So question 1 is not really a big problem. But question 2 is more serious. Why \(F(P)\), and why not something else? The short answer will be that any reason to think that rational actors maximize expected utility, as opposed to actual utility, will also be a reason to think that they solve \(F(P)\) and not \(P\).

Start by stepping back and thinking about why we cared about expected utility instead of actual utility in the first place. Why not just say that the best thing to do is to produce the best outcome, and be done with it? Well, we don’t say that because we take it as a fixed point of our inquiry that agents are informationally limited, and that the best thing to do is what is best given that limitation. Given some plausible assumptions, the best thing for the informationally limited agent to do would be to maximize expected utility. This is a second-best option, but the best is unavailable given the limitations that we are treating as unavoidable.

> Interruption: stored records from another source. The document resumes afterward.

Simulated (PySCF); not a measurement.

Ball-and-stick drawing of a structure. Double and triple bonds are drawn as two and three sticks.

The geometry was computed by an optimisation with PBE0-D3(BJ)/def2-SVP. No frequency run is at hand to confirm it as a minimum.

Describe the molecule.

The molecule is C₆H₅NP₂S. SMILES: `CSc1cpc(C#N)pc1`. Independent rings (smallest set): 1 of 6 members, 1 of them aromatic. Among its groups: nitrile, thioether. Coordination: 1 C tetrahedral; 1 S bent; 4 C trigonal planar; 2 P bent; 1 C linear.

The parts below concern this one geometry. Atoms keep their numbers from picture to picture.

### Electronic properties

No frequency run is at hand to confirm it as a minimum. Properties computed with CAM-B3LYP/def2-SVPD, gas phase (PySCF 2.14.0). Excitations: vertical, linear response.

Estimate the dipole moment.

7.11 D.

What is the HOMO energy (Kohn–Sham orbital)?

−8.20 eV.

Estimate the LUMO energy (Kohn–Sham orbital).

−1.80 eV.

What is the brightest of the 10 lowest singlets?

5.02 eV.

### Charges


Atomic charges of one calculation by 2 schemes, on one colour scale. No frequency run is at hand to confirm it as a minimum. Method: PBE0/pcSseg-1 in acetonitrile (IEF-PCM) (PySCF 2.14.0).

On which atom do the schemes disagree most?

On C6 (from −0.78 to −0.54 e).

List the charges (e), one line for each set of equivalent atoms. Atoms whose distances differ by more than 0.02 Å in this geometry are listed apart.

But agents are not just informationally limited, they are computationally limited too. And we could have instead treated that as the core limitation to be modelled. As Conlisk says, it is “entertaining to imagine” theorists who worked in just this way, taking the agents in their models to have computational but not informational limitations (Conlisk 1996, 691). Let’s imagine that when we meet the Martian economists, that’s how they reason. Conlisk notes a few things that the Martian economists might do. They might disparage their colleagues who take informational limitations seriously as introducing ad hoc stipulations into their theory. They might argue that informational limitations are bound to cancel out, or be eliminated by competition. They might argue that apparent informational limitations are really just computational ones, or at least can be modelled as computational ones. And so on.

What he doesn’t add is that they might suggest that there is a regress worry for any attempt to add informational constraints. Let \(Q\) be the initial problem as the Martians see it. That is, \(Q\) is the problem of finding the best outcome given full knowledge of the situation, but the actual computational limitations of the agent. Then we suggest that we should also account for the informational limitations. Let’s see if this will work, they say. Let \(I()\) be the function that transforms a problem into one that is sensitive to the informational limitations of the agent. But if we’re really sensitive to informational limitations, we should note that \(I(Q)\) is also a problem the agent has to solve under conditions of less than full information.4 So the informationally challenged agent will have to solve not just \(I(Q)\), but \(I^2(Q)\), and \(I^3(Q)\) and so on.5

Orthodox defenders of (human versions of) rational choice theory have to think this is a bad argument. And I think most of them will agree with roughly the solution I’m adopting. The right problem to solve is \(I(Q)\), on a model where \(Q\) is in fact the problem of choosing the objectively best option. If one doesn’t know precisely what one’s knowledge is, then one has to maximize expected utility somewhat speculatively. But that doesn’t mean that one shouldn’t maximize expected utility.

But the bigger thing to say is that neither we nor the Martians really started with the right original problem. The original problem, \(O\), is the problem of choosing the objectively best option. The humans start by considering the problem \(I(O)\), i.e., \(P\), and then debate whether we should stick with that problem, or move to \(F(I(O))\). The Martians start by considering the problem \(F(O)\), i.e., \(Q\), then debate whether we should stick with that or move to \(I(F(O))\). And the answer in both cases is that we should move.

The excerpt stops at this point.